Major Head Start cuts in southern U.P.

Sequestration on the federal level has led to reduction of the Head Start school year by up to 3 1/2 weeks in Menominee, Delta and Schoolcraft counties. The cut affects 254 Head Start children and their families.

The governing board and policy council at the Community Action Agency, which operates the Early Childhood Program, voted to make the cuts earlier this month due to a projected 5 percent cut, or $150,000, in federal funding to the local Head Start program. The cuts will take effect May 1 or 2, depending on a child’s school week.

Sequestration is a program of automatic across-the-board funding cuts adopted by Congress and the President in an attempt to bring leaders back to the negotiating table to pass long-term, specific cuts that would have had less impact on federal programs. When new negotiations didn’t work the automatic cuts took effect.

William Dubord, CAA executive director, said the impact on Head Start is severe because the cuts had to take place in the last two months of the school year instead of being spread out across the entire school year.

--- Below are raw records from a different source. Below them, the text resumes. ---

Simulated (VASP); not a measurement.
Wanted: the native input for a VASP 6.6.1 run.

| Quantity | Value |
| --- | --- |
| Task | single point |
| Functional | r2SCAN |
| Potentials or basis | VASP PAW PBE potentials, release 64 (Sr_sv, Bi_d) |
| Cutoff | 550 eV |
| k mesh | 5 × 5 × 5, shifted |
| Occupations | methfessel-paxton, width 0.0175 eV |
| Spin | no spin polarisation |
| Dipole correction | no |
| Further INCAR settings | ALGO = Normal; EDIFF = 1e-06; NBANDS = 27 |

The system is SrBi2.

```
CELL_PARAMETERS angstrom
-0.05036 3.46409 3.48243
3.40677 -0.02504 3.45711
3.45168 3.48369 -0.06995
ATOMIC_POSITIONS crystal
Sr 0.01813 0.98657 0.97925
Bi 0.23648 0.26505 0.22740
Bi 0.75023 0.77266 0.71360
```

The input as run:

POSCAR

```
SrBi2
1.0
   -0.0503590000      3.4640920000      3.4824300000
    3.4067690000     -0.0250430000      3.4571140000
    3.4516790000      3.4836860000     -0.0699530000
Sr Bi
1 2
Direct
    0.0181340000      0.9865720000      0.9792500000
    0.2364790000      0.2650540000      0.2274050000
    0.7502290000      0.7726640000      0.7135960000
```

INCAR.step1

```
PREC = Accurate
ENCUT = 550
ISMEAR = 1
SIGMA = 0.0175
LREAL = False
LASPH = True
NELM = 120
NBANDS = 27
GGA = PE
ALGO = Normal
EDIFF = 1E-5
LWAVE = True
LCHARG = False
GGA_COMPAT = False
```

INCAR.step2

“Sequestration is the result of the inability of our leaders in Washington to work together. This is not a targeted approach to reducing spending, but is across the board, making it extremely difficult to make cuts in a fair and compassionate way,” Dubord said.

CAA has other programs that will be less impacted by sequestration because those programs receive some state and local support, including millage, and because the cuts can be spread out throughout more of the programs’ fiscal year, Dubord said.

In order to be fiscally responsible, Dubord said CAA leaders can only assume the cuts will not be reinstated next school year. “So we must plan to continue the funding reduction next school year,” he said.

Kim Johnson, Early Childhood Program director, said in a letter to parents that next school year “we anticipate serving slightly fewer children in both Head Start and Early Head Start due to the federal funding cuts, but will be trying to minimize the reductions as much as possible.”

Dubord said the timing of the cut may leave some families scrambling to cover day care for their children and will mean a longer layoff for approximately 70 staff members.

The Early Childhood Program provides comprehensive services that support the healthy development of young children and their families. The program primarily serves low-income families with children from birth to age 5 and pregnant women.